This introduces the cluster section of the configuration file. A cluster takes a given 'key' tag specification and extracts the values. However, it also has a second set of tag specifications that it will extract from the document and these are indexed with the key specification. This is only useful if the key appears in multiple files. An example will hopefully make this more clear.
In documents that refer to each other, it may be useful to know which documents refer to any other given one. This can be done very quickly with a cluster. To use HTML as an example, we could create a cluster based on the href attribute of the A tag as the 'key' value. Then we want to know the head/title of this document that refers to the other. However there are several documents that refer to the original, and we want to know them all. By searching for the URL in the key index, we will then be returned the titles of all refering documents without having to retreive and parse each one individually.
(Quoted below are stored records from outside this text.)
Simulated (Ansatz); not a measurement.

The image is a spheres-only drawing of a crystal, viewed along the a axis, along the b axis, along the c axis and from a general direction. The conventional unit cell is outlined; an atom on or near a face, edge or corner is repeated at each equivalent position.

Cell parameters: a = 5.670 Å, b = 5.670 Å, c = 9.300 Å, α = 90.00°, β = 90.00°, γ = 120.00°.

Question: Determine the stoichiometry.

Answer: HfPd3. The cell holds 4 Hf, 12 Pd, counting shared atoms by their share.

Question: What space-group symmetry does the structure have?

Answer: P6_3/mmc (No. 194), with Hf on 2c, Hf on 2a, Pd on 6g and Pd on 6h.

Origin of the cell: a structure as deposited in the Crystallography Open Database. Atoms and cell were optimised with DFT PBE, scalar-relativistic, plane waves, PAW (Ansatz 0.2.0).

Another example might be to cluster the subject tags in a controlled vocabulary with the title of the record in which they occur, so as to allow the user to find other related documents quickly.
Each cluster also needs its own filedef after the main one. This should have the type of 'CLUSTER'. It then also needs everything associated with a normal filedef, including a DTD and indexes. More on this later.
This introduces a cluster definition, ala indexdef and filedef. Multiple clusterdefs can be used in sequence to define more than one cluster for the database. The following fields make up a cluster definition.
This is the name of the cluster, in the same way that indxtag is the name of an index. They should obviously be unique as per index names. This is used in the normal indexdef, not in the CLUSTER indexdef. See also the information on the clusbase tag. For example:
<clustag> href_cluster </clustag>
This tag contains a 'tagspec' as described above and is the specification of what to create the cluster around. The entire tagspec is used as an exact key, and as such it has the normal attribute set to show this. Using a paragraph level element for a key would be pointless. In our example this would be:
<cluskey normal=EXACTKEY> <tagspec> <ftag> ^a$ </ftag> <attr> href </attr> </tagspec> </cluskey>
The clusmap tag contains a series of mappings for the cluster. This is where we define which tags in the document are to be extracted and clustered with the cluskey, and what they're to be called in the pseudo document.
The from tag contains a tagspec, which in turn contains tag specifications as above. These are the tags in the original document, which should be recorded as data in the cluster. Patterns and multiple tags are allowed. To continue our example:
<from> <tagspec> <ftag> head </ftag> <s> title </s> </tagspec> </from>
Following the 'from' tag, this is where we record the location in which we want the information stored in the cluster. Obviously, this can only be one tag with no patterns. In this case we'll call the tag 'name' (to demonstrate that we can change the name of the tag):
<to> <tagspec> <ftag> name </ftag> </tagspec> </to>
The summarize tag indicates that only summary data should be presented for the entry. It contains the following maxnum field, and a tagspec to define the name of the tag in which the summary information should be recorded. Note that the summary is the only data that will be returned, leave this out if you want to get everything back.
This should contain a number, which is the maximum number of entries to summarise when returning information from the entry. This amount of the most frequently occuring items in the from tag are reported. For example, this would return the 5 most commonly occuring entries, in an element called summary:
<summarize> <maxnum> 5 </maxnum> <tagspec> <ftag>summary</ftag> </tagspec> </summarize>
If there is a cluster database, then a second filedef is required after the first. This second has the type of CLUSTER, and has one additional tag, clusbase, defined below. The filetag field in this second filedef should be the same as the corresponding clustag in the cluster definition. As the cluster maps from one tag to another, it also requires a DTD to be written for it, an associator file and everything else that a normal filedef would have.
This tag should be inside a clusters tag within the cluster filedef. It should contain the name of the filedef which is being clustered. For example, if the filetag of the main file defintion was 'unesco' then the clusbase would be:
<clusters> <clusbase> unesco </clusbase> <clusters>